He made the comments in a pastoral letter, “When Words Fall Short: A Pastoral Letter on Racism,” issued June 10.
“What is needed in this critical moment is a genuine conversion of heart and a commitment to renew our communities,” Thomas said. “The words of Pope Francis ring true in our hearts: ‘Let no one think that this invitation is not meant for him or her.'”
Thomas was direct in the pastoral letter. “This time, words, chants, prayers and placards, however necessary and sincere, will not be enough to satisfy the hue and cry of the people. We want real evidence of real change,” he said.
“We are a church that holds that all life is sacred, from the moment of conception until natural death. Under the banner of Catholic social teaching, we say with resounding voices, ‘Yes! Black lives matter!'”
The bishop frequently cited both Catholic social teaching and the U.S. bishops’ 2018 document, “Open Wide Our Hearts: The Enduring Call to Love — A Pastoral Letter Against Racism,” in his own pastoral letter.

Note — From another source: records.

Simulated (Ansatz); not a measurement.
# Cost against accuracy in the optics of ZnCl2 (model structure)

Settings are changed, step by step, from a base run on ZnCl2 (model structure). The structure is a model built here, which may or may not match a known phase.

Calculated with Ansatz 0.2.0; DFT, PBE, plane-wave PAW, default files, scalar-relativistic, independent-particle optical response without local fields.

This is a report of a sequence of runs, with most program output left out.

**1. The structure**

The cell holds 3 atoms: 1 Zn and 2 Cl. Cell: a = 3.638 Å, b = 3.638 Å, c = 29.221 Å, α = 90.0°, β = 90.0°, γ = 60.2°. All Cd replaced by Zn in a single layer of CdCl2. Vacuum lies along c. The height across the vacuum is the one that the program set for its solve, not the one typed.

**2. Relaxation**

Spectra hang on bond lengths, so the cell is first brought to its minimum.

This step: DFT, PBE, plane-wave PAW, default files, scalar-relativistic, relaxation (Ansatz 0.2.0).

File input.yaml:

“There are no throwaway people, no second-class citizens and no disposable souls. Every person is an unrepeatable and unique gift of God, binding us together as a human family, as sisters and brothers, each with inestimable worth and inalienable rights,” Thomas said.
He reached back to quote the U.S. bishops’ 1986 pastoral letter, “Economic Justice for All: Pastoral Letter on Catholic Social Teaching and the U.S. Economy,” when the bishops said, “Human dignity can be realized and protected only in community.”
“What happens when certain individuals feel unsafe, unprotected, unwanted, and unequal in the very community whose purpose is to provide for them equal protection under the law?” Thomas asked. “Look no further than the headlines of the day.”
“Racist acts are sinful violations of justice. They wear many faces and don many disguises,” Thomas added.
“Racism can be seen in deliberate, sinful acts of violence and extremism, and in attitudes of superiority and prejudicial humor, he continued. “It is found in unjust social structures that tolerate or abet discrimination in hiring, in housing and lending practices, in the denial of educational opportunities, and in disparities in health care. Racism is clearly reflected in the disproportionate imprisonment of minorities.”
“It is also found in sins of omission and complacency, in attitudes of superiority, and in subtle inattention to injustice, most especially when people turn a blind eye to the presence of violence and overt acts of bigotry,” he said.
Putting Catholic social teaching’s preferential option for the poor into practice, Thomas said, “bids us to ask the difficult questions, ‘What are the underlying causes of poverty, misery, inequality and racism, and what must we do to effect real, concrete, and substantial change in the way we live, both individually, and as a society?'”
After having met with local, state and federal law enforcement officials over the past year, “I emerged from these meetings convinced we are a community that has not only learned much from the tragedies and failures of the past, but has also put into place best practices and sound policies to help promote high quality law enforcement and build community confidence,” said Thomas, who was installed in Las Vegas in 2018.
“Perfect? No. But every leader acknowledged that they and their agencies are works in progress, open to substantial community input and constructive criticism.”
Thomas said, “George Floyd’s death is a call to action and a time for community engagement among civic and government leaders, the ecumenical and interfaith community, and members of the community at large to listen attentively and to act decisively, helping address and eradicate the sin of racism and forge a future full of hope.”
He noted, “There are many ways to seize the moment,” he said, listing 16 specific actions, including getting educated on the history and causes of racism in the United States; raising your voice whenever you see racism, injustice or discrimination; disengaging from racial and discriminatory humor; helping to create a just workplace at one’s own workplace; making a conscious effort to engage with people beyond one’s own comfort zones to build relationships; and to “never underestimate the power of the polling place.”